Assistant Professor of English Alvin Henry had a paper published about post-Hurricane Katrina black feminism in the October 2019 issue of English Language Notes.
According to Henry’s abstract, his article intervenes in the debates on African American memory. “After Hurricane Katrina, African Americans had to flee the Gulf, and this created a contemporary new diaspora, which shattered the traditional means of transmitting memories—extended families’ stories—as communities separated. The article analyzes Jesmyn Ward’s response to this evisceration and dispersion of Black memory in Salvage the Bones. She develops “salvaging,” which is a new form of memory and which this article juxtaposes to Toni Morrison’s concept of ‘rememory.’ Instead of rememory’s traumas, Ward suggests that southern Blacks capture the everyday to mitigate the uncertainty of their lives. Salvaging entails scavenging old memories and rememories to forge an amalgamation of overlapping, colliding, and repurposed memories. Salvaging forges independent memory bubbles that can be reentered by descendants to celebrate the periodic losses. This article illuminates a revolutionary system of Black memory making and transmission.”

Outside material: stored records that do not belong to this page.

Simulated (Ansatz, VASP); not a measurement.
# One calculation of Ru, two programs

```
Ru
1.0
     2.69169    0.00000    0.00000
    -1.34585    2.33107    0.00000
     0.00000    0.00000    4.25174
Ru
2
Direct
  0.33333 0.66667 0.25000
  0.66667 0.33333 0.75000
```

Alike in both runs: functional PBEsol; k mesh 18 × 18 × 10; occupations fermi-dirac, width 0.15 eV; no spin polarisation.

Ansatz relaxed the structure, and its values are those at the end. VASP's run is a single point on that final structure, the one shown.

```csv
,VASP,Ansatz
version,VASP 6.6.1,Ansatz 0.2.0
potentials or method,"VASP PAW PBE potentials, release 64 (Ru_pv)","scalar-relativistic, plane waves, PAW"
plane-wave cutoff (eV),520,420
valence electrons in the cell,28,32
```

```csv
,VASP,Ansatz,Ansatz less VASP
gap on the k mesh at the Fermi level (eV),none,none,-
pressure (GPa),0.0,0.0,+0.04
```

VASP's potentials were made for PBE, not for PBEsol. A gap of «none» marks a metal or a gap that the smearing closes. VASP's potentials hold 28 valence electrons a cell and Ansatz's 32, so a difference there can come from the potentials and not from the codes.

At St. Lawrence, Henry teaches English and education courses, as well as teaches in the First-Year Program. He has recently taught “Introduction to African American Literature,” “Out of this World: Alternate Realities in Sci-Fi,” “Black Modernism,” “Contemporary African American Literature,” “Marketing Strategy and Competitive Advantage,” and the First-Year Seminar “Black Science Fiction.”
English Language Notes is a respected forum of criticism and scholarship in literary and cultural studies since 1962, English Language Notes (ELN) is dedicated to pushing the edge of scholarship in literature and related fields in new directions.